In a May 26 letter to John Paulson, the head of Paulson & Co., Issa asks for documents relating to the firm’s $15 million July 2007 donation to the Center for Responsible Lending, an advocacy group that runs community banks to provide loans to low-income Americans, lobbies for stronger consumer protections on Capitol Hill and offers legal aid to victims of predatory lending, among other activities. The Issa letter implies that Paulson donated to the CRL to stoke the housing bubble and thereby increase its returns. (Ben White first posted the letter at Politico.)
The allegations in the Issa letter stem not from a congressional investigation or think tank report — but from Americans for Prosperity, the Koch family-funded conservative advocacy group famed for supporting the Tea Parties and rallying against health care and financial regulatory reform. CRL contends that AFP’s investigation misconstrues the way its lending programs work, and Paulson pushes back against the idea that it used charitable donations for business ends.
“According to reports,” the Issa letter reads, “CRL was involved in a strategy to ‘shake down and harass banks into making bad loans to unqualified borrowers.’ Central to CRL’s strategy were loans made under the Community Reinvestment Act, legislation designed to encourage banks to make loans to low-income borrowers using loosened underwriting standards.”

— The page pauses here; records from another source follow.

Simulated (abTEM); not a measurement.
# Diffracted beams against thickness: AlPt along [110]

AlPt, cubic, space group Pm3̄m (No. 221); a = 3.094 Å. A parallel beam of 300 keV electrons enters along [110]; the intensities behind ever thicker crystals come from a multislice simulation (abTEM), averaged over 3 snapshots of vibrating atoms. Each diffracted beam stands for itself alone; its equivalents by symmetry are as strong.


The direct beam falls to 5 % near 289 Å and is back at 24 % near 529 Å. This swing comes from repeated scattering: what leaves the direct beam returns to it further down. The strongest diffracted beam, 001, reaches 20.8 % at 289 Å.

But the “reports” cited by Issa come from Americans for Prosperity. The quotation comes not from any independent study, but from a FoxNews.com op-ed by Phil Kerpen, the head of AFP. And the Issa letter is a product of AFP’s months-long grassroots campaign to convince Washington lawmakers to investigate the ties between Paulson, CRL and the Obama administration, alleging that Paulson used the CRL to stoke and then pop the property bubble and criticizing the “revolving door” between CRL and the administration.
AFP faults the CRL and other community lenders that do not require high down payments or take on borrowers with bad credit for blowing up the housing bubble. It also alleges that the CRL “harasses” big banks into making bad loans, by accusing them of redlining when they do not penetrate low-income or minority communities, for instance.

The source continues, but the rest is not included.